One year ago at this moment, I was spending my last night in Richland Center, wondering how I’d managed to piece together the plan that would unfold the following day. I’d agreed to begin teaching at the Platteville campus months earlier, in the middle of my summer classes, but my initial efforts to find help with locating a new apartment, and moving all my stuff downstate, failed spectacularly. With a week to go before the planned move, I still wasn’t sure what would happen — both apartment managers and moving companies had screwed me over — but I managed to cobble together a last-second plan where I’d move to Platteville the day before I was scheduled to start teaching, into an apartment whose listing I replied to mere minutes after it got posted online.
To say that the following forty-eight hours were hectic would be a colossal understatement. The move happened, but I was so sore from it that I wasn’t even sure I could make it to campus the following day. I did, but then I had to run around taking care of business I hadn’t been able to handle earlier, to the point where my phone told me that I’d already walked more than four miles before I even taught my first of three classes that day. There was hardly a time to rest in the days to come, either, as I learned of Hedder’s passing that Friday, and then became gravely ill myself a couple of weeks later.

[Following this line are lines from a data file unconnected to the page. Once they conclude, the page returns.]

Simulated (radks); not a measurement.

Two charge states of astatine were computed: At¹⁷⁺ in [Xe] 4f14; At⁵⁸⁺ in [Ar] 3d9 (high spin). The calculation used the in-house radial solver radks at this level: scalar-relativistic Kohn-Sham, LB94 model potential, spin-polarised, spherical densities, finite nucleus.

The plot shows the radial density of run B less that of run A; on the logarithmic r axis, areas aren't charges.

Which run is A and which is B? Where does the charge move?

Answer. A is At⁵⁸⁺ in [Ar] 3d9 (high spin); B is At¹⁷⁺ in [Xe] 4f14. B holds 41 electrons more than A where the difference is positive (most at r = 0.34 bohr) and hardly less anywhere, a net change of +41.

That first semester of teaching here in Platteville was far from perfect, since I was basically playing from behind as soon as I arrived here, but I made it work out. The following semester, of course, I badly sprained my knee the first weekend of the term, and that created all new problems for me to deal with. I’ve had more than my fair share of drama this summer, but compared to the chaos of those first two semesters, it’s been a relative cakewalk. I’ve even managed to get back up to speed on the research for my next book, something that had been elusive for me since long before I moved here 364 days ago.
This coming fall semester, though, is coming with its own share of baggage. Not only am I developing all-new course material as part of an academic fellowship this year (something which, if successful, should help finance a whole lot of special research), but I just agreed to take on an overload for the semester this past Saturday. I’ve only ever done an overload once before in my teaching career, and that was just for part of a term (and so long ago that it was back in Toledo). I’m honestly not sure if I’m more nervous now than I was a year ago tonight, when I was hoping I could get at least a little sleep before my big move.
As if that weren’t enough, we’re in the middle of yet another heat wave here, so if all the thoughts racing through my head right now aren’t enough to keep me up all night, then the hot weather might. I’m trying to take solace in the fact that my body isn’t feeling worn out right now, although walking around in 90-degree weather tomorrow probably isn’t going to make me feel as fresh as a summer’s day as I greet all my new students. I’m trying to avoid psyching myself out before I even get to campus tomorrow, but looking ahead at all the challenges of the coming term, it’s hard to avoid feeling like this semester of teaching may be my most difficult yet.